In a 2015 essay ‘Why Italian?’, she reflects on the interrogation, in Italy, of her decision to move to Rome and speak only in Italian. “People told me,” she writes, “you’re of Indian origin, were born in London, raised in America. You write books in English. What does Italian have to do with any of that?” The short answer, says Lahiri, is: “I write in Italian to feel free.”

What the dimensions of that freedom are, and why English was not sufficient to allow her growth as a writer, are questions that continue to be answered in the essay on her experience of translating Dove mi trovo into English (Whereabouts) herself. To translate something she has published in Italian is, she finds, an act or appraisal, to see it as a work in progress. While translating it into English, she finds in the original text some repetitions and inconsistencies, and starts making a list of changes that could be incorporated in future Italian editions.

A second life

“In other words,” she writes, “the second version of the book was now generating a third: a revised Italian text that was stemming from my self-translation.” This act of revision, of making minor changes, heightens her awareness of the fluidity of the concept of a definitive text. And given the deep reading of a work that had already made its way in the world, it also leads to an awareness of her past selves.

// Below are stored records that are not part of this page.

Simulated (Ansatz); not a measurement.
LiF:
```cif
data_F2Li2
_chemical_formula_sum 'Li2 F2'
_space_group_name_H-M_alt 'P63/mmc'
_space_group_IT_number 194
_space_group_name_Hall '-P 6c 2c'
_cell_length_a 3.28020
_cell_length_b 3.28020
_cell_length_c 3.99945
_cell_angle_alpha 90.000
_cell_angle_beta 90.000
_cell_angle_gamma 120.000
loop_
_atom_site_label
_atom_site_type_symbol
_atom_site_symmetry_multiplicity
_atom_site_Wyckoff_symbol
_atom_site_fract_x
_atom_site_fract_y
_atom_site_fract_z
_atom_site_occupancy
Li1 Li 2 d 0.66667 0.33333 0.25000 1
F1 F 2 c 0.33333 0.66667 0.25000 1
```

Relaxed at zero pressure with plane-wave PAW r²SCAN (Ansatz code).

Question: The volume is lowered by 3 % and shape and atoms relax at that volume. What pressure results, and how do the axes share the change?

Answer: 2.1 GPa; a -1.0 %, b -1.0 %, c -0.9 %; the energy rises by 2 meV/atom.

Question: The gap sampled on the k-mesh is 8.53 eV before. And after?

As Lahiri says in ‘Why Italian?’, “The Italian language did not simply change my life; it gave me second life, an extra life. Reading, writing, and living in Italian, I felt like a reader, a writer, a person who is more attentive, active, and curious.”

Or as she now recalls what she wrote, back in 2000, about working on fiction in English about characters who spoke Bengali in her head, “I translate, therefore I am.”